One of the authors of Tahoe-LAFS started a company that ported the whole system over to cloud storage providers. It's still in alpha, but it's definitly worth a look if you want secure, encrypted storage without relying on a single cloud provider.
It's not like building a website. You need serious funding for hardware. You need people to manage the hardware. You need complex software to manage the data and ensure security. One serious breach early on and you're done.
Competing with Amazon is especially hard since S3 is well established and entrenched. If you use EC2 you're going to use S3.
Pricing would be a primary factor in competing. 3x redundancy is unnecessary. I'm not sure why services still do that. Reed-Solomon or similar redundancy algorithms can provide better protection and use less space. They have CPU overhead but CPUs aren't going to be the bottleneck for a storage service, bandwidth and hard drives will be.
Edit: This would be if you built from the hardware up. I don't think offering a service like S3 on top of other storage services would work as a business. You'd have to deal with too many vendors, too much variation in APIs / software / hardware, lack of control, latency issues, and much tighter margins. IMO you'd be better off starting with bare metal. You could do something like this for personal, smaller scale storage but growing it to scale would be a nightmare.
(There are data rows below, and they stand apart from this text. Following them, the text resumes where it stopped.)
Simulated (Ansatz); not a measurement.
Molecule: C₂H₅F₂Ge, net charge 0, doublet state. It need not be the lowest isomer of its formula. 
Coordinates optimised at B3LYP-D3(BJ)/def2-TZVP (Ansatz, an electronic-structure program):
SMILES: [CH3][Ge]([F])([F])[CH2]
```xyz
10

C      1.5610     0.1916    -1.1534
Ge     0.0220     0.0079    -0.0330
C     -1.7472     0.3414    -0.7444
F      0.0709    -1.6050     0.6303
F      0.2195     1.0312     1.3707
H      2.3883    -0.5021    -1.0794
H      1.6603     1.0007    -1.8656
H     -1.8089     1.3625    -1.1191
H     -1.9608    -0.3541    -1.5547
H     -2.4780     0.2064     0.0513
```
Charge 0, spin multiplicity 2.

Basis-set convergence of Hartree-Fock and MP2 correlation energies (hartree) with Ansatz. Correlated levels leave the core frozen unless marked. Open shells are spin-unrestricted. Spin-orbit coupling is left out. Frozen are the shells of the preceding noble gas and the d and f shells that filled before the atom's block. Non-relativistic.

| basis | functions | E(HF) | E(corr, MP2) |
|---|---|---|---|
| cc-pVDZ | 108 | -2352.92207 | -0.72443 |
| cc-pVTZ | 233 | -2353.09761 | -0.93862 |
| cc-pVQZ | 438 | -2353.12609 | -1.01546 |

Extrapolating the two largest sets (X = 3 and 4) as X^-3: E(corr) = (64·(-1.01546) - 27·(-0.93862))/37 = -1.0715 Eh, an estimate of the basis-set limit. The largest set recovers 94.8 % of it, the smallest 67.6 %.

Most importantly, unlike the OP who speaks of "the big hosting guys don't have a track record of building complex systems software" and your own post speaking of "complex software", we run an architecture that is as simple as possible.
Our failures are always boring ones, just like our business is.
You are correct that a chain of vendors, ending in a behemoth that nobody will ever interact with, and will never take responsibility, is a bad model.
So too is a model whose risk you cannot assess. You have no idea how to model the risk of data in an S3 container. You can absolutely model the risk of data in a UFS filesystem running on FreeBSD.
 ZFS deployment occurs in May, 2012
Also you need to host infrastructure software that knows where your data is sitting, how to deal with provider failures, how to efficiently route requests, etc. which means yet-another-thing-to-configure.
Finally, if the volume of data you're storing is so expensive on S3, I have to wonder why you have all this non-revenue generating data stored in the first place. Processing it also seems more expensive now because the free bandwidth you get from EC2<->S3 won't apply in the Frankenstore model.
I should have mentioned this more explicitly but you could take the buying-raw-storage model and use it to do anything S3 does, I think. Eg you could have three independent whole copies, or one whole copy and 1.5 copies distributed widely.
The only thing I can think of that Amazon could do that you couldn't do, if the raw storage providers are untrusted, is serve the data with no addition hops, since the data would be encrypted.
Obviously they are targeted at backups but you wouldn't need to change a lot to improve performance (mostly it would be in software + some caching boxes I think).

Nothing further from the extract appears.